In a major step toward its most ambitious planet-hunting mission yet, NASA has selected a group of industry proposals to advance critical technologies for the Habitable Worlds Observatory, a next-generation space telescope designed to search for signs of life beyond Earth.
The Habitable Worlds Observatory is envisioned as the first mission capable of directly imaging Earth-like planets orbiting Sun-like stars and analysing the chemical makeup of their atmospheres for potential biosignatures. Beyond the search for life, the mission is also expected to support broader studies of the universe and future human exploration of Mars, the solar system, and deep space.
“The Habitable Worlds Observatory is exactly the kind of bold, forward-leaning science that only NASA can undertake,” said NASA Administrator Jared Isaacman. “Humanity is waiting for the breakthroughs this mission is capable of achieving and the questions it could help us answer about life in the universe. We intend to move with urgency, and expedite timelines to the greatest extent possible to bring these discoveries to the world.”
To meet its scientific goals, the observatory will require an extremely stable optical system, capable of maintaining motion smaller than the width of an atom during observations. The mission will also depend on a coronagraph that can block starlight with a performance level thousands of times more advanced than existing space-based coronagraphs. The telescope is planned to be serviceable in space, allowing upgrades and extended scientific capability over time.
To mature these technologies, NASA has awarded 3-year, fixed-price contracts to the following companies: Astroscale U.S. Inc. (Denver), BAE Systems Space and Mission Systems, Inc. (Boulder, Colorado), Busek Co. Inc. (Natick, Massachusetts), L3Harris Technologies Inc. (Rochester, New York), Lockheed Martin Inc. (Palo Alto, California), Northrop Grumman Inc. (Redondo Beach, California), and Zecoat Co. Inc. (Granite City, Illinois).

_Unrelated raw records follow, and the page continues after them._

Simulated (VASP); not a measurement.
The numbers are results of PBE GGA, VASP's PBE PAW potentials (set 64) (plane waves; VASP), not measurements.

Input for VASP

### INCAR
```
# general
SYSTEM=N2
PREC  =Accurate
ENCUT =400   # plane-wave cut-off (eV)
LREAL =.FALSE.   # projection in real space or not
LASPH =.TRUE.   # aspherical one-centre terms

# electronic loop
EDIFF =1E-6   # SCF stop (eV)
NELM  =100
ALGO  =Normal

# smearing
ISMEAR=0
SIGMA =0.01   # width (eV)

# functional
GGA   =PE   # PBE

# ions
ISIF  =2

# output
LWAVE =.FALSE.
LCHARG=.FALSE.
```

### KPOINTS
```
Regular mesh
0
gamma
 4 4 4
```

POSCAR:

“Are we alone in the universe? is an audacious question to answer, but one that our nation is poised to pursue, leveraging the groundwork we’ve laid from previous NASA flagship missions,” said Shawn Domagal-Goldman, director of the Astrophysics Division at NASA Headquarters. “Awards like these are a critical component of our incubator program for future missions, which combines government leadership with commercial innovation to make what is impossible today rapidly implementable in the future.”
These new awards build on earlier industry partnerships that began in 2017 under NASA’s system-level telescope design efforts and continued with large space telescope technology awards in 2024. The work will also draw on experience from the Hubble Space Telescope, the James Webb Space Telescope, and the upcoming Nancy Grace Roman Space Telescope.